Again, interesting, right, you take a human attribute and you stick a technology word in front of it, artificial intelligence, machine learning, computer vision. All of those are doing really interesting work in terms of how we immediately think about this object. So if you asked AI to name itself, it has to tell you a story about where its name came from. And by the way, that name has a history and a context. And it's a context in a very particular moment in time. AI is, in fact, that phrase is coined back in 1956 in the United States, where artificial was the best thing you could imagine in the immediate post-war period, when intelligence was a glorious notion and where this was deliberately a stake in the ground about a world you were building.
So knowing the name really helps, so that's the first descriptive question.
How'd you get your name and what is it? The second one is, of course, who raised you? Like, who are your parents? So artificial intelligence has a lot of daddies, that really shouldn't surprise you.
We tend to know one set of them in particular and another set not so well.
So as I mentioned, the term artificial intelligence is coined in the summer of 1956 at Dartmouth College in New England in the United States. It comes as the result of a 10 week conference that brought together a number of mathematicians and logicians in the United States with the explicit agenda of crafting a research plan around making machines simulate human behaviour. In particular, ideas about language, learning, and rationality.
The series of people who came together in that moment are mostly young, they have a silent godfather, a man named von Neumann, who is in the background of this conference, organising it.
They have a second participant in this conference who isn't actually there, but whose thinking pervades everything.

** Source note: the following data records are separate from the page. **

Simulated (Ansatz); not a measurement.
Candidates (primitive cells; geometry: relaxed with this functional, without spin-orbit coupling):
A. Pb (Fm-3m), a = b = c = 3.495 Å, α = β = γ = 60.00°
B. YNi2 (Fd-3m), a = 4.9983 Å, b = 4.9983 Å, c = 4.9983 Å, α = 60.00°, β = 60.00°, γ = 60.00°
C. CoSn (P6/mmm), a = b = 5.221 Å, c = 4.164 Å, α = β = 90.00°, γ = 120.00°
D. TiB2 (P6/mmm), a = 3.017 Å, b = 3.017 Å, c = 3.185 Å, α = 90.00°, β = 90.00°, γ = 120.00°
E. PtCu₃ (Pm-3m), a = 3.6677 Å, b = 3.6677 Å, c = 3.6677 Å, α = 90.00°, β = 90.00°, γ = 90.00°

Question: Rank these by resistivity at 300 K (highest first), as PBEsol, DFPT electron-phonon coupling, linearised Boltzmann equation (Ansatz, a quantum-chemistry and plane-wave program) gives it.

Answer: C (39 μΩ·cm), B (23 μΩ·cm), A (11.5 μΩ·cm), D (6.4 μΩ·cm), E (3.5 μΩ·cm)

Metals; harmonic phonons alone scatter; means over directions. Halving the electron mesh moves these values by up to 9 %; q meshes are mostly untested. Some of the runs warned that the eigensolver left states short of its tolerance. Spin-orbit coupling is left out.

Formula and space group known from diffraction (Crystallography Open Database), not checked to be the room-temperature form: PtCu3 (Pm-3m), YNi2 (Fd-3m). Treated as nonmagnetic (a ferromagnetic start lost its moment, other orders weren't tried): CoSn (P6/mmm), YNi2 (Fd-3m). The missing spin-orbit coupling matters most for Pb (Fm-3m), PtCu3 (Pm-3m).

So if you were mathematicians and logicians in 1956 and you have set yourself the task of deciding you can build a technical system that will mirror humans' ability to think, you need something. What you need is someone who's theorised what makes humans think.
And in 1956, the group of people who were at Dartmouth went looking at one American behavioural psychologist for that answer, a man named B. F. Skinner. And you're all going who, here's the thing. B. F. Skinner is an American psychologist, he is famous from basically the 1940s onward, even a little bit before the 40s, he's someone who believed that human behaviours were a consequence of basically electrical impulses and operant conditioning. So your body was subjected to activity, electrical impulses went in your brain and something happened on the other side.
Effectively, he made the body into a machine. He rendered it mechanistically and instrumentalously. He's also someone who believed you could train humans to respond in certain kinds of ways.
Probably no surprise he spent most of World War II working with rats and pigeons, and he firmly believed that you could train them so you could train humans too, you just needed to change our conditioning. You could make us behave differently if you put us in a different set of circumstances, repeated those circumstances and rewarded us for different kinds of behaviour.
Now, if you're a bunch of mathematicians wanting to work out how to build humans, that is an excellent model.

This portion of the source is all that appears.